When it comes to home improvement projects, unfortunately, tight budgets often play a significant part.
For this reason, doing it yourself is often a necessity to help cut the costs and finding any way possible of making your DIY adventure as inexpensive as possible, without compromising on quality.
Completely renovating or replacing your bathroom at a low price can sometimes be a tricky balancing act, especially when you consider just how important it is to do a proper job. If you scrimp on certain elements, you could end up with damp throughout the house, dodgy electrics, or worse.
Similarly, it's worth bearing in mind the cost of your bathroom after it has been fitted - how efficient it is and whether or not you will need to put your hand back into your pocket to maintain it further down the line.
With this in mind, here are a few tips on how to get the best bathroom for your money, without running the risk of doing more harm than good.
Tiling does get easier the more times you do it. However, if you've never tiled before, there is still nothing to worry about.
Because the bathroom is traditionally a smaller room compared to others within the house, the area you will have to cover shouldn't be the largest - meaning doing this job on your own should be less daunting.
One tip that can save you a packet - especially if you are only tiling over a small part of the wall - is to look at taking advantage of boxes of 'seconds' at your local tile shop. Often, these rejects may only have a few defective tiles inside, but will be heavily discounted to reflect that.
Because you rarely end up using all of your tiles on a single project anyway, it could well be worth spending a bit of extra time working out whether or not you can use these cheaper tiles to your advantage by throwing out the faulty ones and making sure there are enough left to finish the job. If the price is significantly different, you could even buy a few extra boxes to cover yourself.
Tiling itself is relatively straightforward and methodical, and there are plenty of thorough guides out there to help you if you're a newbie. Just remember to do a proper job when sealing the tiles with grout - as any gaps will allow moisture to pass through into your walls and floor, which can eventually lead to damp.
Do your research (and shop around)
The more planning you do before starting work on your bathroom project, the better.
By paying close attention to the details well in advance, you can begin sourcing the cheapest materials, suites and accessories - which could help you save plenty of pounds.
Don't presume it pays to get everything from the same retailer. For example, the place you got your taps from may not necessarily be able to offer you the best-priced sink.

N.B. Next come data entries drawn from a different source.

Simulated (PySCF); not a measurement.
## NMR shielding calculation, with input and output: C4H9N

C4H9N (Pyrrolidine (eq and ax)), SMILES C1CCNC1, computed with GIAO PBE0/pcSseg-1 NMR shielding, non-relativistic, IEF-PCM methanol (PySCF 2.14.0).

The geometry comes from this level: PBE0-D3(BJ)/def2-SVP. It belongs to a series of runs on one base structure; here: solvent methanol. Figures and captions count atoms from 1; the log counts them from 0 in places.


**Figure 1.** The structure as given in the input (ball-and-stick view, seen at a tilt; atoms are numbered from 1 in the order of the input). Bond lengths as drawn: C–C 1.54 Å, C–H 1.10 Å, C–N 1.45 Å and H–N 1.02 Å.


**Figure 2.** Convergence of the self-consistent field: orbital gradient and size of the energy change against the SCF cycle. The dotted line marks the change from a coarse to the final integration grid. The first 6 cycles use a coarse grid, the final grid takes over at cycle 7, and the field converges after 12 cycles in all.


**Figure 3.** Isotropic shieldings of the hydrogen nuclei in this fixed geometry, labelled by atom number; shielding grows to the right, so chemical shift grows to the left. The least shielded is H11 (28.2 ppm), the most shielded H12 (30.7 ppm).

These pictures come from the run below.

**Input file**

Similarly, you should also definitely shop around for a plumber if there are bits of work that you don't feel comfortable doing yourself. Here, price isn't something that should always take priority. Seek out referrals so someone you know can vouch for how good the professional is at doing their job.
If you make your decision entirely on price, it could end up being a false economy if the tradesman turns out to be a bit of a cowboy and their work causes more damage that you subsequently end up having to pay for. Doing a background check on them beforehand can go some way to protecting you against this scenario.
We're talking about the eco-friendly approach here rather than the colour, as sourcing water-saving bathroom appliances could end up saving you a significant amount of money if your usage is metered.
There are plenty of products available to help you on your way, with water-efficient showerheads a good place to start. We stock several different parts that create flows that feel much higher than they actually are, saving you both water and power.
However, it's worth bearing in mind that low flow showerheads are not recommended for use with electric showers, as this can potentially damage them.
If you're more inclined to take a bath instead, then keep an eye out for ones that are reduced capacity when you're looking to replace what you have now. This will naturally result in you using less water, helping the environment and your bank balance.
Finally, one of the easiest ways to save money on your energy bills is to invest in insulation for your pipes and hot water cylinder. Wrapping up the former will knock around £10 per year off your bills, while putting a jacket around your tank can save you between £95 to £115 per year.
It's all worth paying attention to when the time comes to give your bathroom a bit of a facelift, as if saving money is the aim of the game, the last thing you want to do is end up spending more money in the long term.